Review by Carson Hearne
Running Time: 1 hour 35 minutes
MPAA Rating: PG-13 for terror and some bloody images.
Directed by: John Krasinski
Written by: John Kraskinski, Scott Beck, and Bryan Woods
(based on a story by Scott Beck and Bryan Woods)
Starring: Emily Blunt, John Krasinski, Millicent Simmonds, and Noah Jupe
In his third directorial outing, John Krasinski creates a depraved, psychological thriller that will chill even the toughest moviegoers. Before this film, Krasinski had only directed a couple flops and a few episodes of The Office. A Quiet Place is definitely a flawed film in certain aspects. But, it surpasses those flaws by breaking the modern horror film formula to create a truly refreshing experience. As long as you have a very well behaved audience, that is.
Taking place not very long from now, a family is trying to survive in a post-apocalyptic world plagued by vicious monsters who are attracted to sound. After a tragic incident occurs, turmoil arises between the family members as they attempt to cope. The father (John Krasinski) is only interested in ensuring his family’s safety and finding a way to kill these creatures. After the mother (Emily Blunt) becomes pregnant, uncertainties raise to a boil and the film refuses to give you any breathing room.
The performances brought in this film are nothing short of astounding. I have never been a big fan of child actors; but, these children portray their roles in such a believable manner. At first, I was unsure about John Krasinski casting his wife, Emily Blunt, as his wife in the film. But, it really creates this chemistry on screen that I don’t think could have been recreated with any other actress. There are some truly beautiful moments that are scattered throughout. In particular, there is a scene where the mother and father are dancing while listening to music through earphones that fills you with comfort even in the midst of such an uncomfortable situation. I won’t spoil anything, but the climax will just crush your soul and can easily turn you into a weeping mess if you give it enough thought.

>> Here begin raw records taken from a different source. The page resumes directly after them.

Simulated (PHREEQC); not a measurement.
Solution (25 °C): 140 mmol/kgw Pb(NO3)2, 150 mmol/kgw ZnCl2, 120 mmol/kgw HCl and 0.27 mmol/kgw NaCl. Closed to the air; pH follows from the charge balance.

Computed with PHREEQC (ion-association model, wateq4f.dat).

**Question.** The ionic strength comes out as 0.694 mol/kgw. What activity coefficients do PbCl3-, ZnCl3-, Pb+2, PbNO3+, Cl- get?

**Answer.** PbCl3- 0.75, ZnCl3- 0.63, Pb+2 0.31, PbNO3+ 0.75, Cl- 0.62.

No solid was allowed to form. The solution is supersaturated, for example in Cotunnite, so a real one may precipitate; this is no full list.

The beginning of A Quiet Place is very similar to 28 Days Later, but shot without the Danny Boyle style. The writing and the production design are both very well done in making the film very atmospheric. But, the sound design is what really makes A Quiet Place work, and deserves a nomination (at least) at the 2019 Oscars. This is not a film for you to wait to pick up on DVD/Blu-Ray. It is meant to be seen in a movie theater, or at least with a very good surround sound set up, to get the full experience of how they use silence to their advantage. A downside to seeing it in theaters is that it is so popular, that you are very unlikely to see this in an empty theater. You more than likely will find yourself having a very hard time watching this film with annoying audience members. In the theater I was in, I was lucky enough to only have a couple people that were somewhat distracting. I highly recommend seeing this film on a weekday, at the earliest time you can make to avoid any distractions.
This film is subject to a few flaws that kept me from considering it a perfect film. First off, I really wish that they would have kept the creatures more mysterious. After a few scenes into the film, you’ve already gotten a good look at them. I felt that it diminished some of the fear that could have been very well incorporated. In fact, the most terrifying scenes are the ones where you can only hear the creatures but can’t visually see them, but sadly most of those are saved for later. I have to say, there is a scene where the creatures show up on the security cameras; it is one of the most frightening shots in recent years.
Another flaw that bothers me with most modern films is that lack of stylized cinematography. If Krasinski would have only spent more time and thought into creating cinematography that would really create an original view of this very interesting landscape. To give him credit, it is his first successful film that he was in charge of, and I will be keeping an eye out on him in the future. Finally, there was one jump scare in this film that I felt was very unnecessary since the scene could have ended up being very moving. But, instead they tried to go for the scares and I did not agree with that decision. They did also use jump scares in the right ways in other sections of the film, there was one that made me almost jump out of my seat; it takes a lot to scare me as bad as A Quiet Place did.
Despite it’s flaws, A Quiet Place is one of the most intense films to come out in this decade. This is the best film I’ve seen so far this year, and the fact that such an entertaining film was made with little to no dialogue is astonishing. It is incredibly easy to ruin a normal film; it is twice as easy to ruin a film that loses half of what makes it up. Without much audio, you put so much emphasis on the screen and every little sound that is heard. It makes you realize that you have to make everything you see and hear twice as interesting, or else the film will crash and burn. Overall, A Quiet Place is a very technically smart film that shows you can still make an inventive horror film.